The Irving G. Thalberg award goes to Dino De Laurentiis

03/25/2001

By Jane Sumner / The Dallas Morning News

This year, Oscar's Oscar, a k a the Irving G. Thalberg Memorial Award, goes to a bigger Comeback Kid than Bill Clinton. Only Dino De Laurentiis is no kid.

But at 81, the son of a Naples pasta maker is still doing what he's done with passion for 61 years – producing films. His latest is the $151 million-grossing hit Hannibal.

The Academy of Motion Picture Arts and Sciences' highest honor commemorates the 1920s and 30s wunderkind, who supervised more films than anybody in Hollywood.
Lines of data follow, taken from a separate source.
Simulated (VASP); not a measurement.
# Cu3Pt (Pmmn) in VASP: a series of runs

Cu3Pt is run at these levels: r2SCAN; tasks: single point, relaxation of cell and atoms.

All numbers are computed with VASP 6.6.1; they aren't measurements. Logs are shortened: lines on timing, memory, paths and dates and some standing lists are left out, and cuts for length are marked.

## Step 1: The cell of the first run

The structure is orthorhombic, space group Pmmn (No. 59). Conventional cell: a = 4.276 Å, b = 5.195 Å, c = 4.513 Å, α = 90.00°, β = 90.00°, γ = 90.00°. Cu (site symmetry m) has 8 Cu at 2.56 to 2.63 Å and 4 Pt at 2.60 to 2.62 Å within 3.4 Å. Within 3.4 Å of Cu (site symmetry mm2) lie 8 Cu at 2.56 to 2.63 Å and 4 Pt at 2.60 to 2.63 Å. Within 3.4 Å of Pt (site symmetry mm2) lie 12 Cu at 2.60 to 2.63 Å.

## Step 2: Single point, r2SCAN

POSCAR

Voted on by the academy's board of directors, a bronze bust of the production tycoon is presented for "the most consistent high level of production achievement by an individual producer."

Actually, De Laurentiis' level hasn't always been tip-top. His 200 some films include such turkeys as Orca, The Bible (Leonard Maltin recommended reading the book instead), Hurricane, Tai-Pan and (errgh!) Dune.

But in post-war Italian cinema, the feisty risktaker was a vital force, producing such gems as Bitter Rice, La Strada and The Nights of Cabiria.

Later, he would produce cult faves Blue Velvet, Barbarella, Conan the Barbarian and Manhunter, a kind of prequel to The Silence of the Lambs.

These days he oversees one or two films a year with producing partner-wife Martha, whom he met on the set of Ragtime, where she was New York production accountant.

At 17, the movie-crazy would-be actor left home to go to the Centro Sperimentale di Cinematografia, the film school created by Mussolini in Rome. By the time he was 20, no longer enamored of acting, he produced his first film L'Amore Canta in Turin.

Back from the army after World War II, he returned to producing with the erotic "neorealistic'' hit Bitter Rice, starring sultry Silvana Mangano, who became his first wife in 1949.

With Carlo Ponti (Sophia Loren's hubby), he formed a company in the `50s that produced the Federico Fellini masterworks La Strada and The Nights of Cabiria. Both won foreign-language Oscars.

After the partnership with Ponti dissolved in 1957, he built Dinocitta ("Dino City''), a huge studio center near Rome, and launched such overblown Hollywood-star spectacles as Ulysses, War and Peace and Anzio.

But in the early `70s economic problems forced him to close the film center, sell it to the government and move to the United States. He blames his withdrawal on legislation requiring government-subsidized films to hire all Italians, thus putting an end to his international productions.

At first he flourished in the States with thrillers such as Serpico, Death Wish and Three Days of the Condor, but a series of big-budget bombs, such as King Kong Lives, which cost $21 million and took in less than $2 million, undermined De Laurentiis Entertainment Group (DEG) and its 32-acre studio in Wilmington, N.C.

Finally, in 1988 he was forced to resign as DEG board chairman. Not long afterward he filed for bankruptcy, and his estranged wife Mangano filed for divorce.

But he surfaced again with Dino De Laurentiis Communications, producing a string of no-starters but hitting it big with Assassins starring Sylvester Stallone and Antonio Banderas in 1995.

The legendary producer, who says he'll go on making films until he dies, won't be content to sit on his Thalberg. Even now he's working with Oscar-winning screenwriter Ted Tally (The Silence of the Lambs) on adapting Red Dragon, the Thomas Harris book that introduced man-eating Dr. Lektor, now known as Lecter.